16 Orthogonal Complementary Subspaces, Projections, Normal Form

Lecture from 08.11.2024 | Video: Videos ETHZ

Orthogonal Complementary Subspaces

Recall that for a subspace $V$ of $R^{n}$ , its orthogonal complement $V^{⊥}$ is defined as:

$V^{⊥} = {x \in R^{n} ∣ v^{T} x = 0 for all v \in V}$

$V^{⊥}$ is also a subspace of $R^{n}$ .

Key Properties of Orthogonal Complements:

If ${v_{1}, \dots, v_{k}}$ is a basis for $V$ and ${w_{1}, \dots, w_{l}}$ is a basis for $V^{⊥}$ , then:

Dimensionality: $l = n - k$ (The dimensions of a subspace and its orthogonal complement add up to the dimension of the ambient space).
Basis of $R^{n}$ : ${v_{1}, \dots, v_{k}, w_{1}, \dots, w_{l}}$ forms a basis for $R^{n}$ .
Unique Decomposition: Every vector $x \in R^{n}$ can be uniquely expressed as $x = v + w$ , where $v \in V$ and $w \in V^{⊥}$ .

Also recall the crucial relationship between the nullspace and row space: $N (A) = R (A)^{⊥} = C (A^{T})^{⊥}$ .

Decomposition of $R^{n}$

Lemma: Double Orthogonal Complement

For any subspace $V$ of $R^{n}$ , $V = (V^{⊥})^{⊥}$ . (The orthogonal complement of the orthogonal complement of a subspace is the subspace itself.)

Proof

Let ${v_{1}, \dots, v_{k}}$ and ${w_{1}, \dots, w_{l}}$ be bases for $V$ and $V^{⊥}$ , respectively. We know $l = n - k$ .

By definition of orthogonal complements, $v_{i}^{T} w_{j} = 0$ for all $i$ and $j$ . Consider $(V^{⊥})^{⊥}$ : the set of all vectors orthogonal to every vector in $V^{⊥}$ . Since $v_{i}^{T} w_{j} = 0$ , each $v_{i}$ belongs to $(V^{⊥})^{⊥}$ . Therefore, $V \subseteq (V^{⊥})^{⊥}$ .
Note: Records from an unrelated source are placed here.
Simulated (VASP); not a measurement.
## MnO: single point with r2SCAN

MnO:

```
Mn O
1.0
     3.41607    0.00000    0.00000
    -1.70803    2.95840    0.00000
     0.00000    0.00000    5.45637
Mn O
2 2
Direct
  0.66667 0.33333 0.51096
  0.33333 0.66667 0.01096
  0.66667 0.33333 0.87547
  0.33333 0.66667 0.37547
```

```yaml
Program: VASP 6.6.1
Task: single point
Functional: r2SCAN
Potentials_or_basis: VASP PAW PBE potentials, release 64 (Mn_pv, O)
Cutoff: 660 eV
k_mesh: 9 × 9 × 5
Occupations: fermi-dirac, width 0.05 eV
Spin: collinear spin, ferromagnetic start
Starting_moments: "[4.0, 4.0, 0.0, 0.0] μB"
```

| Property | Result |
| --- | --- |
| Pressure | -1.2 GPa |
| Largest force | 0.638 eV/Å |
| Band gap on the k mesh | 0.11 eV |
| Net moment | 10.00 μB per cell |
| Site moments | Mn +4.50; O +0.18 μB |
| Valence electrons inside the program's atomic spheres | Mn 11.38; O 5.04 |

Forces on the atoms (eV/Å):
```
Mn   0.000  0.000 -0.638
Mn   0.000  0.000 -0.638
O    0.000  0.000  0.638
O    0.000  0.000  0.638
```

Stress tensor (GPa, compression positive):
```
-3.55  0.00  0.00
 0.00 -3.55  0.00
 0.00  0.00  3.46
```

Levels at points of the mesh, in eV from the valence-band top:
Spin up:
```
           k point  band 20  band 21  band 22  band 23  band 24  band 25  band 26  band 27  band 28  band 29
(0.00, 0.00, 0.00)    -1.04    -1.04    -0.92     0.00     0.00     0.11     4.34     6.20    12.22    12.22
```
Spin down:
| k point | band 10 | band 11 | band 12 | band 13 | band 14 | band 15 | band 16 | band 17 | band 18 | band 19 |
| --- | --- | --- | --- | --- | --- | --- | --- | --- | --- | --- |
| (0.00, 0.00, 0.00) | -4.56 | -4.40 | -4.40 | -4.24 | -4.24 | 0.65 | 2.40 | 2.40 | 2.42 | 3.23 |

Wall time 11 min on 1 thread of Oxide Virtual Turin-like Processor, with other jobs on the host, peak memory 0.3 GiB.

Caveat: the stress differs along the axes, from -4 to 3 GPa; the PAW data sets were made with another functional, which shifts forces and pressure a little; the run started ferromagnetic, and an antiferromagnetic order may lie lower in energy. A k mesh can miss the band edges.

Now, $dim (V) = k$ and $dim ((V^{⊥})^{⊥}) = n - dim (V^{⊥}) = n - (n - k) = k$ . Since $V$ is contained within $(V^{⊥})^{⊥}$ and they have the same dimension, we conclude $V = (V^{⊥})^{⊥}$ .

Corollary: Decomposition of $R^{n}$

For any subspace $V$ of $R^{n}$ , $R^{n} = V + V^{⊥} = {v + w ∣ v \in V, w \in V^{⊥}}$ . This means any vector in $R^{n}$ can be written as the sum of a vector in $V$ and a vector in $V^{⊥}$ .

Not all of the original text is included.